Reputation: 309
I am comparing two df, it gives me False
when using .equals()
, but if I append two df together and use drop_duplicate()
it gives me nothing. Can someone explain this?
Upvotes: 2
Views: 1592
Reputation: 294228
These are completely different operations and I'd have never expected them to produce the same results.
pandas.DataFrame.equals
Will return a boolean value depending on whether Pandas determines that the dataframes being compared are the "same". That means that the index of one is the "same" as the index of the other, the columns of one is the "same" as the columns of the the other, and the data of one is the "same" as the data of the other.
See docs
It is NOT the same as pandas.DataFrame.eq
which will return a dataframe of boolean values.
Consider these three dataframes
df0 = pd.DataFrame([[0, 1], [2, 3]], [0, 1], ['A', 'B'])
df1 = pd.DataFrame([[1, 0], [3, 2]], [0, 1], ['B', 'A'])
df2 = pd.DataFrame([[0, 1], [2, 3]], ['foo', 'bar'], ['A', 'B'])
df0 df1 df2
A B B A A B
0 0 1 0 1 0 foo 0 1
1 2 3 1 3 2 bar 2 3
If we checked if df1
was equals
to df0
, we get
df0.equals(df1)
False
Even though all elements are the same
df0.eq(df1).all().all()
True
And that is because the columns are not aligned. If I sort the columns then ...
df0.equals(df1.sort_index(axis=1))
True
pandas.DataFrame.drop_duplicates
Compares the values in rows and doesn't care about the index.

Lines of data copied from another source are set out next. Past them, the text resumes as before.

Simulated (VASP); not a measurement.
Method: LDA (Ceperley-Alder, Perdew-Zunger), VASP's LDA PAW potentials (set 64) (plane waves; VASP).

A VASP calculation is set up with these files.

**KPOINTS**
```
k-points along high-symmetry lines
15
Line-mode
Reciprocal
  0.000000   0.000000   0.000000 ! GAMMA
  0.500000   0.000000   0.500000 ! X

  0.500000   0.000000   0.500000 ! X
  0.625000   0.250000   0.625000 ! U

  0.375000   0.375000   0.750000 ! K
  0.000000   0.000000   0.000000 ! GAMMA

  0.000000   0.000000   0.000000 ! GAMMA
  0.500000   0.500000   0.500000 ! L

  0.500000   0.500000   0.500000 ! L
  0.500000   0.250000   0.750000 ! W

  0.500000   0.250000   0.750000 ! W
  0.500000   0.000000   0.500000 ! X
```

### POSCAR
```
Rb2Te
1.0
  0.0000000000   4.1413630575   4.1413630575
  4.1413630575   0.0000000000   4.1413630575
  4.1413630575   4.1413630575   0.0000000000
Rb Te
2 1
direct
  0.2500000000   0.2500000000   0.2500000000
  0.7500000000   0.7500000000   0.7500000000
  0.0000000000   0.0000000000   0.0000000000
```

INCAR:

So, both of these produce the same looking results
df0.append(df2).drop_duplicates()
and
df0.append(df1, sort=True).drop_duplicates()
A B
0 0 1
1 2 3
When I append
(or pandas.concat
), Pandas will align the columns and add the appended dataframe as new rows. Then drop_duplicates
does it's thing. But it was the inherent aligning of the columns that does the what I did above with sort_index
and axis=1
.
Upvotes: 2
Reputation: 9
maybe the lines in both dataframes are not ordered the same way? dataframes will be equal when the lines corresponding to the same index are the same
Upvotes: 0